Demonstrators supporting Syrian dictator Assad at anti-AIPAC protest in Washington, D.C., March 2019. Photo: Phil Pasquini / Shutterstock.com
What does “imperialism” mean in today’s globalized world? Since the Vietnam War, the default position of many who call themselves anti-imperialists has been simply to oppose anything done by the United States or its Western allies. But does the old anti-colonial binary — “the West and the rest” — still work at a time when economic rule is exercised not by national governments but by a global neoliberal elite of unthinkably rich men whose main allegiance is not to any country but to their offshore bank accounts?
One could see neoliberalism — sometimes called “market fundamentalism” — as one form of imperialism, another being a more old-fashioned nationalism of, say, a Donald Trump or Viktor Orbán, who want to turn the clock back to a time when borders were walls and tariffs the rule.
That is roughly the position of Rohini Hensman, a Sri Lankan activist living in India, whose recent book Indefensible: Democracy, Counter-Revolution, and the Rhetoric of Anti-Imperialism (Haymarket Books, 2018), gives rise to such questions. She also insists that anti-imperialists today must pay attention to Russian, Iranian, UAE and Saudi economic deals and military adventures.
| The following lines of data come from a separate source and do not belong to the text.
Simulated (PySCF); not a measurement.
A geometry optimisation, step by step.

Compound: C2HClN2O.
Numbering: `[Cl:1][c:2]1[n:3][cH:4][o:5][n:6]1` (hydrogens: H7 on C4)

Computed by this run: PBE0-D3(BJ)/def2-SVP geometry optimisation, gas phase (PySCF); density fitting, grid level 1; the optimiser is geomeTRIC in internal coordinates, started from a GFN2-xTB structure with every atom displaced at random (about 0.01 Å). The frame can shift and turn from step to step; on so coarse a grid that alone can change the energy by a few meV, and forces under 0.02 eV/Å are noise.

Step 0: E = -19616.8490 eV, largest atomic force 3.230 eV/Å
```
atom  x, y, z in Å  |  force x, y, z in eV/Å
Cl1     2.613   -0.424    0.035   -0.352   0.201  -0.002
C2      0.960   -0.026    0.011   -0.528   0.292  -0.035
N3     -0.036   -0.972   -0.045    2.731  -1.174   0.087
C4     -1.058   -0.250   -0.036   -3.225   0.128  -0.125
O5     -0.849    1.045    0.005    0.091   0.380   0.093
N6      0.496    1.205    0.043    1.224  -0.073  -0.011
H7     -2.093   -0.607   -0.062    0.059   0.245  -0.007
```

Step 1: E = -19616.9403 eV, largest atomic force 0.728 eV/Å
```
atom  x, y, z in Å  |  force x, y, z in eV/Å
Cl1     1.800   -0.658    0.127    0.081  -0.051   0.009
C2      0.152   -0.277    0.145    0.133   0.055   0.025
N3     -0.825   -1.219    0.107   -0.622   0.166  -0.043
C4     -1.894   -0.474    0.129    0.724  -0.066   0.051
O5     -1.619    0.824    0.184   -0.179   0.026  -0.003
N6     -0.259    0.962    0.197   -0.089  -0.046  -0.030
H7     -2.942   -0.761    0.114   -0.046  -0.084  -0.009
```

Indefensible is an important book for anyone on the left who cares about foreign policy and human rights. By asking why so many leftists have ended up siding with dictators, Hensman puts together the pieces we need in order to break with Stalinist traditions and a version of anti-imperialism that lets everybody except the US off the hook.
In the book, Hensman distinguishes between classical imperialism, where raw materials were forcibly extracted from the colonies, and today’s globalized economy, in which production has been unhooked from the national state and corporations send jobs wherever labor costs are lowest, regardless of the effects on workers in a corporation’s home nation.
She argues, “[i]n a globalised world economy, where productivity was the key to success, militarism became an impediment to economic power.” This is particularly true in the US, where she follows Chalmers Johnson in arguing that a madly disproportionate defense budget has led to social deprivation and democratic deficits.
Hensman is upfront about her political stance: anti-imperialists should stand against the oppression of one country by another. Socialists should show solidarity with democratic revolutions, not with the counter-revolutionaries trying to crush them. People in the Global South who seek democracy should be taken at their word rather than accused of being manipulated by the West, as if nobody else could possibly desire the same rights to free expression or assembly enjoyed by people in Europe and North America.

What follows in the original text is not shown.